As a record heatwave pushed California’s electric grid to the brink last week, the world’s most powerful lithium-ion battery was unveiled outside San Diego, showcasing a technology that could cut the risk of blackouts and aid the state’s climate goals. LS Power’s Gateway battery has far more wattage than the Tesla built Hornsdale Power Reserve in Australia, the previous record holder. Yet Gateway will soon be surpassed by even bigger projects in California. Batteries could help the state reach zero-carbon energy targets that were called into question over the past two weeks as furious demand for air-conditioning forced grid managers to make brief power cuts. California has rapidly built up solar photovoltaic generation in the past decade, but the resource fades at sunset.

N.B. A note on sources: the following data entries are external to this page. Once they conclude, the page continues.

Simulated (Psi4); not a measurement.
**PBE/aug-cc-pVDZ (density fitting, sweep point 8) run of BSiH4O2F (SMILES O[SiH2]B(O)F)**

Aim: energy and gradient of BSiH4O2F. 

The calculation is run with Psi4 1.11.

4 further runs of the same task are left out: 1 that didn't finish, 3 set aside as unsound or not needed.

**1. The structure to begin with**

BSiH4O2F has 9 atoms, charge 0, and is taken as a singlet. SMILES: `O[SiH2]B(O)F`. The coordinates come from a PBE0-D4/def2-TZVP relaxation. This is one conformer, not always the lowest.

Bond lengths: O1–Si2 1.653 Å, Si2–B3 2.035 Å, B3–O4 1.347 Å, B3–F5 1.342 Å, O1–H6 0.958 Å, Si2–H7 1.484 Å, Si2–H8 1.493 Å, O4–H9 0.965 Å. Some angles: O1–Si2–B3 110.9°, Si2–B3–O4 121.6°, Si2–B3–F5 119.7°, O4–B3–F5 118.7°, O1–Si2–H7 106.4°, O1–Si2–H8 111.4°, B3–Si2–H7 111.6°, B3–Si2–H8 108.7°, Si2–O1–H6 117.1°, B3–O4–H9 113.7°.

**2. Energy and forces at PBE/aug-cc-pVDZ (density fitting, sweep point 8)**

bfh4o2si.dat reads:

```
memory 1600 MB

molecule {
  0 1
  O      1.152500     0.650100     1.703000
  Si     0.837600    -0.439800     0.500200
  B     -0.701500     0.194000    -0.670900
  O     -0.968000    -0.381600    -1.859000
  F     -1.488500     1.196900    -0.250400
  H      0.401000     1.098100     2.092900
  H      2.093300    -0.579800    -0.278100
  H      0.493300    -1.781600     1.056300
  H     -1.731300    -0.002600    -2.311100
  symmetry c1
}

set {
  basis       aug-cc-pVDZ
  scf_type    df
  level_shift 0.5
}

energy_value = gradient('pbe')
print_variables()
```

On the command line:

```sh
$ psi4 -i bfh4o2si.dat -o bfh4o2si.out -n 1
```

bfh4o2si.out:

Batteries can store surplus solar energy at midday, discharging it in the evening. Grid operators have traditionally summoned natural gas-fired “peaker” power plants to serve this peak demand window.
“We’re building what I think of as the new type of peaker plant,” said Cody Hill, LS Power’s vice-president of energy storage. “This is dispatchable capacity that doesn’t have a smokestack.” Gateway’s debut almost doubled California’s battery storage capacity. When it reaches full strength at the end of August it will be able to discharge 250 megawatts – 100MW more than Hornsdale after an expansion there is completed. One megawatt can serve about 750 homes in California.